I wonder, for the diffusion equation in the form:
$$\frac{\partial}{\partial t} T = \nabla\cdot(\alpha \nabla T)$$
let say, that I want to solve this on a ball. Assuming that $f$ is spherically symmetric, then $f=f(r)$ and the above equation reduces to
$$\frac{\partial}{\partial t} T = \frac{1}{r^2}\frac{\partial}{\partial r}\left(r^2 \alpha(r) \frac{\partial T}{\partial r}\right)$$
But I can also think about the problem in a different way, because the function depends only on radial direction, I can "forget" all lateral directions and treat the problem 1 dimensionally, but then the diffusion equation would look like:
$$\frac{\partial}{\partial t} T = \frac{\partial}{\partial x}\left( \alpha(x) \frac{\partial T}{\partial x}\right)$$
In this post, it was shown that if one defines $\Gamma(t,r) \equiv \frac{T}{r}$ I can get the form from spherical coordinates to look like the 1 dimensional version.

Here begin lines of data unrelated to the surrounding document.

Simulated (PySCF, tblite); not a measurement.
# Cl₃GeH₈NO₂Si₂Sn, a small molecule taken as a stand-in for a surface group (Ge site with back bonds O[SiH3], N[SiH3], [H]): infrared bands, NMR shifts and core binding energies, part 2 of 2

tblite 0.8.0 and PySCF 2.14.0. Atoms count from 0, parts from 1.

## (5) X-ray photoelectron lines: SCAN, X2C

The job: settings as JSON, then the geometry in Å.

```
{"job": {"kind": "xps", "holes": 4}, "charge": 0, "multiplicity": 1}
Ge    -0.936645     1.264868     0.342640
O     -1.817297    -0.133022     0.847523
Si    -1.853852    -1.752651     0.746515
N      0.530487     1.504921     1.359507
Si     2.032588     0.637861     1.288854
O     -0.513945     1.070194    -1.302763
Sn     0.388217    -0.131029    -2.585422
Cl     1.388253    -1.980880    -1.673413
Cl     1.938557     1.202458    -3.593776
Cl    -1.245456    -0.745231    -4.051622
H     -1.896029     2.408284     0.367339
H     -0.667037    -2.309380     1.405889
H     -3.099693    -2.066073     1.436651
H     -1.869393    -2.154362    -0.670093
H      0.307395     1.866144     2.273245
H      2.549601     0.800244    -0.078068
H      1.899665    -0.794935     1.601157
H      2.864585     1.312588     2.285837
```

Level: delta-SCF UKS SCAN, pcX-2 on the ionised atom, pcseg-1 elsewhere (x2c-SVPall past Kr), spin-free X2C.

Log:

But I cannot reconcile the meaning of that. Because, if I solve both equations, in one case I get $T(t,x) = f(t,x)$ in the other I get $T(t,r)=r\Gamma(t,r)$ but the $\Gamma(t,r)$ is also $\Gamma(t,r) = f(t,r)$ and thus $T(t,r)=r f(t,r)$. But $r$ and $x$ are just notations, so I recast the second result in even more suggestive form: $T(t,x) = x f(t,x)$ and I got two different solutions.